05.05.14

More treasures from the world of corporate sharing

Posted in Culture of Lickspittle, Cyberterrorism at 5:22 pm by George Smith

Even stuff you did more than 20 years ago isn’t safe from corporate theft. If there is a way to steal labor, it will be done. Here then for your enjoyment, from the Morning Call, a piece I did as a free-lancer in 1992. The Call, which belonged to Times-Mirror, now Tribune, never had a contract with any free-lance writers.

Digital distribution didn’t exist in any form for it. Free-lance articles were never copied to the wire service from Allentown.

But this piece has existed in the Call archives for 22 years. And while the newspaper has no digital rights to it, that hasn’t stopped it from putting it on the web.

I’m taking it back today.


It’s Not That Tricky To Use The PC For April Fool’s Revenge

Dear Mr. Computer Dude:

My PC plays Rossini’s “William Tell Overture” every time I turn it on. I can’t find anything about this in the manual. Is it an undocumented feature?

— Puzzled

Has this ever happened to someone you know? Like, maybe around April 1?

Time to get even! If you have a PC and a double sawbuck to spare, you’re all set to try your hand at some electronic practical jokes and maybe learn a little about computer security in the process.

The sweetest way to get started on this April Fool’s revenge project is to let someone else provide the stoop labor. Just right for that purpose is a mall bookstore paperback called “Stupid PC Tricks” by Bob Levitus and Ed Tittel (Addison-Wesley; $19.95; 137 pp.). The book itself isn’t very helpful. However, the two floppy disks that come with it are — they contain the makings of a number of clever, cheap and, most important, user friendly practical jokes.

To start, the disks contain a program known as TRIP (as in drugs, not cruise).

Now, what you want to do to embarrass that goldbricking co-worker who’s always playing a favorite computer game when the shift supervisor’s not looking is this:

1. Take a disk that TRIP is on and insert it into your colleague’s work station PC floppy drive. Type A:, then .

2. Now, type TRIP 5.

3. Then type CLS to clear the PC monitor so there’s no evidence of your fiddling.

TRIP is a deeply aggravating trick which installs itself into a computer’s memory and alters the color of all letters on the TV screen in a random fashion at a rate predetermined by the number typed after TRIP.

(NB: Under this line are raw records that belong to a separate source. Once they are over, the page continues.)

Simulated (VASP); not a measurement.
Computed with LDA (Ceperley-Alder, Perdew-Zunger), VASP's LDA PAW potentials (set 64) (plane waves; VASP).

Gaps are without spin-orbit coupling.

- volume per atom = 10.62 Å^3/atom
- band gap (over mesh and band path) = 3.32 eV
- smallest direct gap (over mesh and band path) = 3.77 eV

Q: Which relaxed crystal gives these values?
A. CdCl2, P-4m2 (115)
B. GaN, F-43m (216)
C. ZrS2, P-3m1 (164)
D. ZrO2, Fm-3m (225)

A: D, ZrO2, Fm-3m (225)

TRIP is not destructive, but it is quite impossible for anyone to work at a PC with text characters pulsing queasily in different colors. And TRIP is easy to dismiss (but don’t tell any of the victims). Simply restarting the PC flushes TRIP from the system.

More devious and experienced users, perhaps your teen-age kid, for instance, will greatly appreciate TRIP’s potential when tied into a PC’s autoexec file (computer-ese for the routine the PC runs on start-up before it hands over control to the operator.) Heh-heh.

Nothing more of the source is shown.